Physicists have simulated a photon interacting with an older version of itself in an experiment that could help reconcile quantum mechanics and relativity
One of the curiosities of general relativity is that it seems to allow time travel. Various physicists have discovered solutions to Einstein’s field equations that contain loops that return to the same point in space and time. Physicists call them closed time-like curves.
At first glance, these kinds of time machines seem to lead to all kinds of problems, such as the grandfather paradox. This is where somebody travels back in time and kills their grandfather meaning they could never have been born and so could not have gone back to kill the grandfather.
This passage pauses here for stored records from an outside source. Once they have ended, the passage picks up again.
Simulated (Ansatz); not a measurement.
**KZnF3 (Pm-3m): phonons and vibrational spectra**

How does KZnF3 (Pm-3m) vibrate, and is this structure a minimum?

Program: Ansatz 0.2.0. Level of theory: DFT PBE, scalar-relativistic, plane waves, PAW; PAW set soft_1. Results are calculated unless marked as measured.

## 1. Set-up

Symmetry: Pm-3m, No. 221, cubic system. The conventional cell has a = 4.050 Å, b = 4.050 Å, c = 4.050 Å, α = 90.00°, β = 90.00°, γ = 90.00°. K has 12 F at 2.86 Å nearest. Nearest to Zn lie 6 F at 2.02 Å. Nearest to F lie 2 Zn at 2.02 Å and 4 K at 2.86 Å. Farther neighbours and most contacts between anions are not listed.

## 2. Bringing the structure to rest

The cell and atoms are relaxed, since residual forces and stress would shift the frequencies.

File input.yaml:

That’s just bizarre so physicists have attempted to find ways to prevent these paradoxes. In the early 90s, for example, cosmologists showed that a billiard ball entering a wormhole that leads to a closed time-like curve must always meet its older self coming out of the wormhole. What’s more, the resulting collision always prevents the ball entering the wormhole in the first place. In other words, the billiard ball would simply bounce off the entrance to a closed time-like curve.
So much for classical objects and time travel. But what would happen if a quantum particle entered a closed time-like curve? In the early 90s, the physicist David Deutsch showed that not only is this possible but that it can only happen in a way that does not allow superluminal signalling. So quantum mechanics plays havoc with causality but in a way that is consistent with relativity and so prevents grandfather-type paradoxes.
Deutsch’s result has extraordinary implications. It implies that closed time-like curves can be used to solve NP-complete problems in polynomial time and to violate Heisenberg’s uncertainty principle.